Know and celebrate your area

Whatever meal we are making, we reflect as much as possible the local produce. Our guests have told us that they appreciate this. The Loire Valley is famous for its wines and also for its delicious range of goats’ cheeses, so both figure at our place. When we offer a plateau de fromages, we ensure that we buy the freshest and best cheeses straight from the local fromagerie. Or we’ll buy from the local market where the ripe creamy or hard goats’ cheeses are legendary. Many of the supermarkets in our area have also come up trumps with a wonderfully eclectic selection of regional cheeses.

We make use of celebrated mushrooms in the region such as the oversized galipettes, which we stuff with goats’ cheese and roasted vegetables as a starter for an evening meal. It’s another way of celebrating our lush region.

I like to pick up on authentic French recipes and interpret them

That certain French touch

I like to pick up on authentic French recipes and interpret them. One hit with our customers is tarte tatin, made with apples and puff pastry. In season, I sometimes make it with local strawberries. Our area also has some of the very finest of cherry tomatoes, in particular those from Les Jardins de Rabelais near Chinon which is just along the road from Chez Teresa. A savoury tart using these local gems makes for a piquant and tasty dish.

We serve a chocolate fondant as a luxury lunchtime dessert, teatime treat or as part of our evening menu. My recipe was inspired by a traditional French recipe drawn from a wonderful book that I read when we first moved to France, The Elusive Truffle by Mirabel Osler.

Building a rapport with suppliers

Over the years we have established good relationships with many of the stallholders at our fruit and vegetable markets where we buy most of our fresh produce including sublime honeys. It’s good for us both for community liaison and for business. Sometimes vendors even throw little extras for good measure or give us a competitive price. We also encourage our guests to visit our markets, as there is nothing like the colour and atmosphere of a market to illustrate what an area is like. Guests often appreciate an insider’s information.

Teresa’s interpretation of tarte tatin

Teresa’s interpretation of tarte tatin

Give the guests a good start

In our experience, guests like to have a choice for their breakfast. We offer two types: a French “classique” including brioche, butter, homemade jams, local honey, juices and cereals, along with good-quality tea, freshly ground coffee and hot chocolate. For a supplement we offer a popular cooked breakfast, and many of our guests have told us how much they appreciate having such choices.

As we’re in the Loire Valley, in the summer we can offer a bowl of delicious Mara des Bois strawberries with a creamy soya yoghurt or a slice of fresh, chilled melon.
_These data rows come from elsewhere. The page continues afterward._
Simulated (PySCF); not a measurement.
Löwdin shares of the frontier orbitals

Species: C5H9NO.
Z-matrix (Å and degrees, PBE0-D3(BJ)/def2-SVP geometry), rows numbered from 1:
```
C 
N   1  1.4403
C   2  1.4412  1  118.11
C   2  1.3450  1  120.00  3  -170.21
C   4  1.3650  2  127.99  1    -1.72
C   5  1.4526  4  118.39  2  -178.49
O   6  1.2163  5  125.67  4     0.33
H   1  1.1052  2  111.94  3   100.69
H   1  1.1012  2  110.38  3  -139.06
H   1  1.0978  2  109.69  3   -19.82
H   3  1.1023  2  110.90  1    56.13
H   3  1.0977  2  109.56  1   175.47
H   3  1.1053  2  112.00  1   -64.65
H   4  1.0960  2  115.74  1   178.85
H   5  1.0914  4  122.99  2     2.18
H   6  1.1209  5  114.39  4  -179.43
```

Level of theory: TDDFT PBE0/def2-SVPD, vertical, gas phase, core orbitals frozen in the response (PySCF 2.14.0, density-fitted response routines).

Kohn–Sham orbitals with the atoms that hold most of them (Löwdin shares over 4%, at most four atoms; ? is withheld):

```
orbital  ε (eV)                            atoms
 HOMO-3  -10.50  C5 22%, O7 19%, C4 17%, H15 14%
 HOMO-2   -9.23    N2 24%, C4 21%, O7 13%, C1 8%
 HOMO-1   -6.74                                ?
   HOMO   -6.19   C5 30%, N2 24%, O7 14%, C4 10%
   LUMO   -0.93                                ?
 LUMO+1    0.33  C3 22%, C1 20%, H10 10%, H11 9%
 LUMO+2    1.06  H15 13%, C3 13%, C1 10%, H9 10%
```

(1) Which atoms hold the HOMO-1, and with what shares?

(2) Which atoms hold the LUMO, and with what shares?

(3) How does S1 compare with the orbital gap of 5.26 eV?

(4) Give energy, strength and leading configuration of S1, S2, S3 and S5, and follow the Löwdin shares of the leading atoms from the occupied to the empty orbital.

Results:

“Can you provide a gluten-free breakfast?” is something we have heard more and more since we first opened Chez Teresa in 2006. We are delighted to do so. Fortunately in France, gluten-free products are readily available and the breadth in the supermarkets has considerably broadened over the years.

Award winner

Managing guests’ expectations is important. At Chez Teresa, we create well-thought-out menus featuring a range of good-quality home-cooked food using locally sourced ingredients. Although we cannot claim to be something we are not, over the years many of our French and international guests have asked for our recipes. They can now buy a copy of the 'Chez Teresa Recipe Book', which in 2018 won the Best International Cookbook at the Gourmand World Cookbook Awards. These were launched in 1995 by Edouard Cointreau, and they honour the best food and wine books from around the world. To be the recipient of an award is truly an honour and means a great deal to me and to my family.

Presentation is key

If the food is the act, then the table and the dining area are the theatre and the setting. In our experience of running our business, guests appreciate those fine touches such as fresh flowers, candles, attractive serving plates and glasses, freshly laundered table linen and napkins. Such details lead to an overall positive experience. We ensure that the dining area is airy in the warm months and cosy during the winter.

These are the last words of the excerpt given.